The corps then spent six months accepting public comments on the alternatives from communities along the Missouri river. The corps' final plan is supposed to take those comments into account but must be based mostly on the
Endangered Species
Act.
The corps currently operates a series of dams and reservoirs to keep water flowing straighter and deeper for river barge shipments and to
prevent lower river
flooding. The federal Fish and Wildlife Service administers the Endangered Species Act and has given the corps until 2003 to switch to a more seasonal ebb and flow.
Some Dakota and Montana residents, upstream of the dams, said the Fish and Wildlife recommendation would benefit the $84-million boating and fishing industry and provide more water for irrigation. But some also expressed concerns that the proposed changes would decrease hydropower production thereby resulting in higher electricity rates.
Indian tribes have expressed fears that fluctuating reservoir pool levels and river channel flows would create bank erosion which would expose their burial grounds and other cultural sites.

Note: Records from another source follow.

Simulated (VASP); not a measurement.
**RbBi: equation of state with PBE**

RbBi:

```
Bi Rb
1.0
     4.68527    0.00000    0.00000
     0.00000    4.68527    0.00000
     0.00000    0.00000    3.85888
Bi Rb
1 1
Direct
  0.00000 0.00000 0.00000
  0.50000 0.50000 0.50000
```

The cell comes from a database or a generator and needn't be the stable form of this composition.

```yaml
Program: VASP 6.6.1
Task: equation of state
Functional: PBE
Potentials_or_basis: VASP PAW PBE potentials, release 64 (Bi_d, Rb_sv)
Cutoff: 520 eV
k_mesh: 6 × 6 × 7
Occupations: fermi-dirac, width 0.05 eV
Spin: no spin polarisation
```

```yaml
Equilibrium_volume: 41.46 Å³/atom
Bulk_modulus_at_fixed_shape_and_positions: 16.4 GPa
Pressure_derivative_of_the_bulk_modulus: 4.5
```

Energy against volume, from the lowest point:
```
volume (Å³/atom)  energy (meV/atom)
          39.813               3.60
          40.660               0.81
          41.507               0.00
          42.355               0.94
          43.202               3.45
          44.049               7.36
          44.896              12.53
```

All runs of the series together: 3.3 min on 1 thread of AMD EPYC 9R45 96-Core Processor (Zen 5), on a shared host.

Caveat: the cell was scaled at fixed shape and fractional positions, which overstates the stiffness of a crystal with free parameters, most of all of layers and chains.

Comments from residents in Nebraska, Iowa and Missouri (states below the upper river dam systems) in the lower Missouri River states, said the recommended changes (a spring increase and summer decrease in flows) proposed by the U.S. Fish and Wildlife Service officials would result in devastating spring floods, damaging farmland, parks and marinas. Government should protect people from flooding, not cause floods.
Farmers and shippers say the lower summer flows would halt grain shipments along the waterway for good. The $7 million commercial barge industry would grind to a halt. Without the water transportation alternative, farmers will have to rely on what amounts to a transportation monopoly, resulting in higher prices and less reliable service.
Municipal water departments fear that lower river water levels will disrupt river water volume intake levels, forcing the public to burden lower
potable water supplies. Power generation plant interests have expressed
that low summer flows will cause them concern regarding availability
of water for steam turbine operation and nuclear reactor coolant. They also express fears that normal cooling water discharge could put them in violation of permits that regulate the river's temperature.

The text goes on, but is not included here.